Now, take one such conformal equivalence, $\psi$ such that $\psi(0)=\frac{L+i}{2}$ and $\psi'(0)>0$ and let $z_j=\psi^{-1}(c_j)$.
Note that the map $r(z)=-z+L+i$ is an automorphism of $[0,L]\times i[0,1]$ which maps $c_j$ to $c_{j+2}$, where addition is taken mod $4$. By the uniqueness part of the Riemann Mapping Theorem, this implies that $r(\psi(z))=\psi(-z)$. Accordingly, $z_j=-z_{j+2}$.
For $a>0$ let 
$$
\Psi_a(z)=Cay \left(a \frac{Cay^{-1}(z)-Cay^{-1}(e^{i\theta_4})}{Cay^{-1}(z)-Cay^{-1}(e^{i\theta_2})}\right),
$$ 
which is an automorphism of $B(0,1)$ mapping $e^{i\theta_4}$ to $-1$ and $e^{i\theta_2}$ to $1$. Furthermore, the expression is continuous in $a$. In particular, let $x_a$ denote the intersection of the line $t\Psi_a (e^{i\theta_1})+(1-t\Psi_a (e^{i\theta_3}))$ with $\mathbb{R}$, which is again continuous. Now, as $a\to 0,$ we see that $x_a\to -1$ and as $a\to \infty,$ we have $x_a\to 1,$ implying, by the Intermediate Value theorem, that there is some $a$ such that $x_a=0.$ This happens if and only if $\Psi_a(e^{i\theta_1})=-\Psi_a(e^{i\theta_3})$. 

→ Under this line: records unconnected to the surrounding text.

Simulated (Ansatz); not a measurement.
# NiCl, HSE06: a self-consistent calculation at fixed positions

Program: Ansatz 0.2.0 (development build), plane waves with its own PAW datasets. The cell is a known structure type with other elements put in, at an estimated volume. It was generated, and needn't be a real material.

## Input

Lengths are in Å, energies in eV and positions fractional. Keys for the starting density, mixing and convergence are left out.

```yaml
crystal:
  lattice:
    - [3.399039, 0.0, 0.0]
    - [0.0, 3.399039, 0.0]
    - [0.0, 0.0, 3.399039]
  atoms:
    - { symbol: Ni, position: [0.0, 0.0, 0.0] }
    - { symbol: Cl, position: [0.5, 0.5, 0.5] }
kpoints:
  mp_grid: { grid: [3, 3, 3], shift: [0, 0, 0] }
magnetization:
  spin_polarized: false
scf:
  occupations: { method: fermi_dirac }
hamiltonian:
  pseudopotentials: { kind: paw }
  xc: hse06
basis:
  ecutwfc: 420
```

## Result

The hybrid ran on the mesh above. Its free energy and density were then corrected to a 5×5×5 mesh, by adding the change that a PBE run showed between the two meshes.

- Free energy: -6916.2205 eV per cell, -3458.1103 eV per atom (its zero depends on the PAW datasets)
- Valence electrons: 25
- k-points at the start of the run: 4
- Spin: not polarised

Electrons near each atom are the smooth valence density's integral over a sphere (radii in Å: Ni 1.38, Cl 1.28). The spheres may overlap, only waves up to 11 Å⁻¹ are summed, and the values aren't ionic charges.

Then, however, since the only automorphisms of $B(0,1)$ that fix $0$ are the rotations, the desired conformal equivalence exists if and only if the rotation taking $e^{i\theta_1}$ to $z_1$ also happens to take $e^{i\theta_2}$ to $z_2$. Now it only remains to establish that any such set of four points can be realised as pre-images of corners. 
Fixing $z_1=1$ and $z_3=-1,$ we wish to argue that $L_0\mapsto z_2(L_0)$ is continuous on $[0,L]$. Indeed, applying $\psi^{-1}$ to $[0,L_0]\times i[0,1]$ yields two points $z_2'(L_0):=\psi^{-1}(L)$ and $z_3'(L_0):=\psi^{-1}(L_0+\frac{i}{2})$. Then, there is an $a(L_0)>0$ such that 
 $$
 \zeta_{L_0}(z)=Cay(a(L_0) (Cay^{-1}(z)-Cay^{-1}(z_3'(L_0)))
 $$
 maps $z_2'(L_0)$ to a point diametrically opposite the image of $z_4$. By the previous uniqueness statement, $\zeta_{L_0}(\psi^{-1}(z))$ must be a rotation of the map from $[0,L_0]\times i[0,1]$ to $B(0,1)$ mapping $\frac{L_0+i}{2}$ to $0$. 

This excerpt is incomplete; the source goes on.